Directors and Choreographers: Patrick King & Johan King Silverhult
Trust, resilience, falling – it’d be hard to find any kind of artist who’d know more about these topics than acrobats, performers who embrace life or death exploits every night with a bravery few can muster. In centring these themes, and exhibiting plenty of fun thrills along the way, the Copenhagen Collective provides a heart-racing but slightly muddled night of spectacle.
The fun part is simple: the troupe is world-class and the routines they perform are immediately enthralling. There’s intelligent direction on display too, as each section of the performance has ideal pacing, with the gradual introduction of a new movement dynamics that build and build in complexity until a point of climax, where the most risky and daring version of the dynamic is attempted, usually to great success. The exploits are at some points so out there that the massive Peacock Theatre strains to contain them, especially as things become more and more vertical throughout the evening.
The muddled side of things comes in the form of the narrative, or more accurately, the show’s attempt at narrative. Starting with a loud cacophony of voices expressing self-doubt and uncertainty that return throughout the show, it often feels like a very incomplete story is being told. Throughout the first half of the runtime, these voiceovers dominate while certain acrobats take centre stage to act out what’s hinted at by the audio, but the trouble is that little of it comes together into something coherent, and we’re left with snatches of emotion rather than a story to get invested in.
This puts the first half strongly in the realm of interpretative dance, but what’s being displayed and what might be interpreted is weakly defined. Thankfully, around halfway through the show seems to realise its own pretensions and comes to a hard stop, breaking the fourth wall and making light of everything that’s come before. From this point on, acrobatic spectacle becomes the main focus of the show to great effect, the whole thing becoming unabashedly fun, and the remaining dance moments focus on that fun over any kind of pseudo-thematic depth.
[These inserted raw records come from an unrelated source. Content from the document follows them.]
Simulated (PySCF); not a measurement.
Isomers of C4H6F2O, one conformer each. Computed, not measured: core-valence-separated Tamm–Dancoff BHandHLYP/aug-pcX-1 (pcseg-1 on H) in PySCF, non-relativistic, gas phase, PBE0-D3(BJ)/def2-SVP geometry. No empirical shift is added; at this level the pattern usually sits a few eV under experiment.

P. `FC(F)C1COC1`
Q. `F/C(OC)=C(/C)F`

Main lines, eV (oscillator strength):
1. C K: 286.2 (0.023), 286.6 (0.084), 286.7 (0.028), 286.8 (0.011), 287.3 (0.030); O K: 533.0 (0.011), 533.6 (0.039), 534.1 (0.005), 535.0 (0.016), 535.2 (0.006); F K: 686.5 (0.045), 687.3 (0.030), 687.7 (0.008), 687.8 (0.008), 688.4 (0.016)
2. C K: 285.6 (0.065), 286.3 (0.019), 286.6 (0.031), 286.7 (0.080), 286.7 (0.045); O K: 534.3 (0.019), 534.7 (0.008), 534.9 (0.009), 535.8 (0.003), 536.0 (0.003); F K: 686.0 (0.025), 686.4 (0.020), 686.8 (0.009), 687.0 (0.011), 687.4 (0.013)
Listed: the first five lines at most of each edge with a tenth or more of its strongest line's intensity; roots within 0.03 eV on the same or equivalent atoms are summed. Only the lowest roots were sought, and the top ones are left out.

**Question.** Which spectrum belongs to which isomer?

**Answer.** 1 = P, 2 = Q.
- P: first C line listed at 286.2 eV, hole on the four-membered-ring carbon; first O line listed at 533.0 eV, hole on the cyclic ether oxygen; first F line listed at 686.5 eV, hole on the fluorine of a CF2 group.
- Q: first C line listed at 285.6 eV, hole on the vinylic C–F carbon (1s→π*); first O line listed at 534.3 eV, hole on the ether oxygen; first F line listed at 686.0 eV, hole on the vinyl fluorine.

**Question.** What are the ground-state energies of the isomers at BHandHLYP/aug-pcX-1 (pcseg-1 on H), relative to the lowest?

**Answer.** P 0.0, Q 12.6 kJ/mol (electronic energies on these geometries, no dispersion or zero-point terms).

It’s a show of two clear halves, then, and the second can be recommended without hesitation. It does still feel like it’s trying to have it both ways in this current form; to have a lot of the self-serious stuff without fully delivering on it, instead choosing to make light of its failure to find a solid story to guide the night. Doubling down one way or the other would make for an overall experience that lives up to the incredible physical talent on display.